Skip to content

vss-devel/zimmer

Repository files navigation

zimmer is a package for creating ZIM files from Mediawiki-powered wikis.

The package consists of 2 scripts:

  • wikizimmer.js — dumps the wiki's articles into a collection of static HTML files.

  • zimmer.js — builds a ZIM file from a static HTML files collection. Historically, zimmer.js is mostly a drop-in replacement for zimwriterfs with a notable exception: it doesn't support withFullTextIndex option (index format is not documented).

wikizimmer.js unlike to mwoffliner does not depend on the Parsoid and Redis and zimmer.js unlike to zimwriterfs doesn't depend on the zimlib.

The package is relatively easy to install and it can even process some wikis running rather old versions of the Mediawiki engine.

Installation

Requirement: node version >= 10.4.0

With npm globally

npm i -g git+https://github.com/vadp/zimmer

or

Manually

  • Clone zimmer from Github or download ZIP
  • Install dependencies: npm install
  • Make wikizimmer.js and zimmer.js executable
  • Optionally symlink both scripts into some directory available in your $PATH:
    ln -s wikizimmer.js <some directory in $PATH>/wikizimmer
    ln -s zimmer.js <some directory in $PATH>/zimmer

Usage

Run either of scripts with '--help' switch to see the list of all options available.

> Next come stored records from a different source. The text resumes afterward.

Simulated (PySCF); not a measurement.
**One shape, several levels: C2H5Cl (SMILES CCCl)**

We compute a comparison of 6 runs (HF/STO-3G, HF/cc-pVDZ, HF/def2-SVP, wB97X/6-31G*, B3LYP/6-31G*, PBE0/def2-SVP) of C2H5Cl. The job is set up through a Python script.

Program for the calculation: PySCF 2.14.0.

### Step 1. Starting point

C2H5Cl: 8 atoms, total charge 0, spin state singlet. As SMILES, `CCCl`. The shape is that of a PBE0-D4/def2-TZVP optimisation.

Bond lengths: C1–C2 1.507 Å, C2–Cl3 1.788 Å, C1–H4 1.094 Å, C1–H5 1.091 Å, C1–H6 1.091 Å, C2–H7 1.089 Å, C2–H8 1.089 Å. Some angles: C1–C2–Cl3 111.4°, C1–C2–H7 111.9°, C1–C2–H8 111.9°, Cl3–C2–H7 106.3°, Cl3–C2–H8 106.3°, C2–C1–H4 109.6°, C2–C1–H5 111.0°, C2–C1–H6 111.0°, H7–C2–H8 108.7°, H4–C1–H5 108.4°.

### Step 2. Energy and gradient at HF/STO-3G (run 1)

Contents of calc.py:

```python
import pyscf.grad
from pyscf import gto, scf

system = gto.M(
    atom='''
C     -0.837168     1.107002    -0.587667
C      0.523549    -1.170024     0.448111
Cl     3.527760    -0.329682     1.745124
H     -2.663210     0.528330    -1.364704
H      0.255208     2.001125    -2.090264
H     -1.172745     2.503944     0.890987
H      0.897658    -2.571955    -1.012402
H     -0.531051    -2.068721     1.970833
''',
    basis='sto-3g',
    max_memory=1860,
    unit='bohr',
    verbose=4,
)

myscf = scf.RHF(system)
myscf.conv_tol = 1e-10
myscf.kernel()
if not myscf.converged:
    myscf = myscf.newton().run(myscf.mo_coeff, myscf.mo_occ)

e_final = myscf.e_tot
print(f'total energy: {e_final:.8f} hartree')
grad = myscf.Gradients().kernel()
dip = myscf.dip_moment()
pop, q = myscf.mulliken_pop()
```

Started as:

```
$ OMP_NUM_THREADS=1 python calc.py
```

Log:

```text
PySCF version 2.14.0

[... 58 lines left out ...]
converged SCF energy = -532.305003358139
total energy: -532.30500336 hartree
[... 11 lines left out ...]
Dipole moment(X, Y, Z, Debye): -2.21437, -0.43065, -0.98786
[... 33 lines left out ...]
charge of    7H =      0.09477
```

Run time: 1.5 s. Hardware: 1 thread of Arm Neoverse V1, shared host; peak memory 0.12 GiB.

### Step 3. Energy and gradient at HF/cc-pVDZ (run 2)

The process of creating a ZIM file from a wiki consists of 2 parts.

Example:

  • Dumping a wiki to a local collection of static HTML files:

wikizimmer https://en.wikivoyage.org/wiki/Pisa

will dump all articles from the main name space (aka 0 or '') at the https://en.wikivoyage.org to the directory en.wikivoyage.org. The URL to a particular page is quite important in this case as this page's styling is used as a template for all other pages in the dump, so wikivoyage listings, for example, are rendered correctly at the static page of the dump.

  • Building a ZIM file:

zimmer --optimg en.wikivoyage.org

will pack the content of the en.wikivoyage.org into the en.wikivoyage.org.zim. zimmer.js with --optimg option will recompress the images in the dump to save some space.

Notes:

  • wikizimmer.js requires a public access both the normal web interface and to the wiki's API interface.
  • To dump a HTTPS server with a self-signed certificate you need to set an environment variable: NODE_TLS_REJECT_UNAUTHORIZED=0
  • The most options of the zimmer.js are optional as it fetches the relevant metadata from the dump created by wikizimmer.js. Perhaps only --optimg option is rather important if you want to save some space.